Discovering how the bridging market operates in other countries could lead to further evolution and fuel even greater growth
According to the West One bridging index, gross lending stood at a record high of £2.17bn for 12-month period preceding July 2014. This figure makes impressive reading given in the same period to March 2012 the bridging industry broke the £1bn barrier for the first time.
In little over two years, the sector has delivered over 100 per cent growth. The apparent rise in popularity of bridging finance got me thinking about whether bridging is utilised in other parts of the world.
Bridging finance in France – certainly on a large scale and for residential property – appears to be limited. The product, known as Pret Relais, offers a loan on French property between 70-100 per cent loan-to-value on a full status basis and limited to a maximum term of two years.
As affordability for the loan is underwritten using bank statements and payslips, the rate of interest offered is far closer to that of a conventional term mortgage and far more competitive than equivalent lending via UK lenders. Obvious disadvantages are that it appears to be available for purchase only and capital raising is not permitted.
Despite full affordability underwriting, it is possible to obtain Pret Relais on a roll-up interest basis by taking out a specialist insurance premium for the loan duration. This is an interesting concept. Rather than servicing interest, an insurance premium is paid giving guarantee to any lender and preventing large deductions in gross lending without such indemnity.

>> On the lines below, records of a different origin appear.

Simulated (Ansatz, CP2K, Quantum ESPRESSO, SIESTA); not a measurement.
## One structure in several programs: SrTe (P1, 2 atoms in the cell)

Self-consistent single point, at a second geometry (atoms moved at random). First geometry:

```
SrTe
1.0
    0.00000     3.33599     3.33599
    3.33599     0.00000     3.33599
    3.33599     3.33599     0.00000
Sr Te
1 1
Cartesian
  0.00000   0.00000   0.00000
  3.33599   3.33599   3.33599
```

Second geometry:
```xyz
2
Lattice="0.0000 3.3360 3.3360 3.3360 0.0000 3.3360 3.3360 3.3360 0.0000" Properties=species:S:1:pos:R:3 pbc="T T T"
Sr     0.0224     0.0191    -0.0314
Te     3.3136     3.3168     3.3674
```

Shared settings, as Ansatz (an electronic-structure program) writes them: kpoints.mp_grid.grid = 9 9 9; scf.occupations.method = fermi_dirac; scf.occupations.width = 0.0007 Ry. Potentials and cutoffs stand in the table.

Moving across the Atlantic, short-term property finance in the US seems to more closely mirror that of the UK. Taking California as an example, very few conventional lenders advertise bridging finance or gap loans as they are more commonly known.
One prime lender, ANZ Bank, advertised a product but it was at a low LTV and required interest to be serviced and full affordability checks are carried out. Much like the UK, bridging finance is catered for by boutique funders, presumably either syndicating on a peer-to-peer basis or managing institutional money.
Three leading bridging lenders in California are Arch Bridge Loans, Security Financial Services and Lone Oak Fund. All three offer three to 24-month funding on non-owner-occupied residential and commercial property, presumably as lending on owner-occupied property, as in Britain, is regulated.
Interest rates vary between 7.65-9.9 per cent per annum on a fixed basis and offer a maximum of 75 per cent LTV for first charge and 65 per cent for second charge security which seem broadly on a par with domestic pricing. Typical loan origination fees are between 2-2.5 per cent, which again is broadly similar to our pricing of product fees.
When reviewing recent transactions conducted by Lone Oak Fund it was clear to me how borrower uses for specialist property finance are the same whether in Brentwood, Essex or Brentwood, California.
Unsurprisingly, bridging finance is not a UK phenomenon but it is interesting to discover how funding, regulation, criteria and pricing work in different countries. This article merely scratches the surface but understanding different practices may lead to further evolution and fuel even greater growth.
Moving back exclusively to domestic matters, it would be remiss of me to not comment upon the recent acquisition of West One by Enterprise Finance.
Enterprise chief finance officer Emily Gestetner described the purchase as “unconventional” as “the market is more used to lenders acquiring distributors”. This is certainly true. Do keep in mind, however, a bridging lender has been purchased here and when is the last time you can recall the purchase of a bridging lender taking place? Bridging lenders have restricted “book” value due to the relative shortness of loan term. This deal is convenient for both parties as Enterprise can grow West One through its significant distribution and Enterprise gains three talented people in Duncan Kreeger, David Kreeger and Stephen Wasserman. I suspect this purchase was not significant in terms of cash but rather all continuing parties from West One can see equity uplift potential.
I wonder how lenders and packagers will view this purchase and if it will have an impact on how West One and Enterprise Finance are strategically managed. As managing director of a rival packager and distributor I have serious concerns in supporting a bridging lender which is wholly owned by a competitor.